The Tokyo moment

One concept I developed for my PhD was the “Tokyo moment”, basically a very large city growing rapidly. I did this to show how much of a trailblazer Tokyo, the world’s first Asian megacity was, and what this might mean for other cities in developing countries. I also used this “moment” to argue why I chose my period of observation as that covering the postwar period until roughly 1970.

I define the “Tokyo moment” as a twenty-year period in which a relatively large metropolitan area (>4.0 million inhabitants at the outset) at least doubles its population. This brings them close to or in some cases above the ten-million-inhabitants threshold, broadly agreed upon as the marker of a megacity.

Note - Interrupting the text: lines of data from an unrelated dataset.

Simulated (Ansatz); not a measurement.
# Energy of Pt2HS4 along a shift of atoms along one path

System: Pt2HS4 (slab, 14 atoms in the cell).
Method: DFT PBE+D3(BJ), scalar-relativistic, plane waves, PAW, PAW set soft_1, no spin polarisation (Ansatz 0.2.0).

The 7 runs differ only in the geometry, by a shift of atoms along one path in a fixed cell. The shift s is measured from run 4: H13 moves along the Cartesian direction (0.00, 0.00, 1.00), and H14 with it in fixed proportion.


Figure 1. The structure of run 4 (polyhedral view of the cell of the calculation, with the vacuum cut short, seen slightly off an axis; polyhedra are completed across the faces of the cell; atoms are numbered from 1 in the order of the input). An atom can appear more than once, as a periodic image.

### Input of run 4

Using UN Population Division figures, there are (only?) 20 cities having had a Tokyo moment (or having one right now). Note that one city can have multiple “Tokyo moments”. In fact, most developing megacities go through at least two of these moments, showing that their rapid “megacity growth” extends over a period of more than 20 years.

Time frame Cities
1950-1970 Tokyo, Osaka, Los Angeles
1955-1975 Mexico City
1960-1980 Mexico City, Mumbai
1965-1985 Mexico City, Mumbai, Sao Paulo
1970-1990 Mumbai
1975-1995 Mumbai
1980-2000 New Delhi, Shanghai
1985-2005 New Delhi, Shanghai, Dhaka, Beijing
1990-2010 New Delhi, Shanghai, Dhaka, Beijing, Bangalore, Chongqing, Tianjin, Lagos
1995-2015 New Delhi, Shanghai, Dhaka, Beijing, Bangalore, Chongqing, Tianjin, Lagos, Kinshasa, Johannesburg, Guangzhou
2000-2020 Dhaka, Beijing, Bangalore, Lagos, Kinshasa, Guangzhou, Chengdu
2005-2025 Beijing, Hangzhou, Lagos, Kinshasa
2010-2030 Lagos, Kinshasa, Luanda
 
Total cities 20
Of which Asian 13 (65.0%)

Asian cities claim 13 spots in this list, broadly in line with Asia’s share in the global population. There is only one Western city (LA) and two Latin American cities (Mexico City, Sao Paulo) on the list. Johannesburg is the first of four African cities to experience a “Tokyo moment”, with Lagos and Kinshasa just about done with their first lap.

Doubling a city’s population in 20 years translates into an average annual rate of growth of about 3.5%, which can realistically only work with large-scale migration. This is a feature uniting all of the cities above, just how they managed to deal with such migration varies starkly.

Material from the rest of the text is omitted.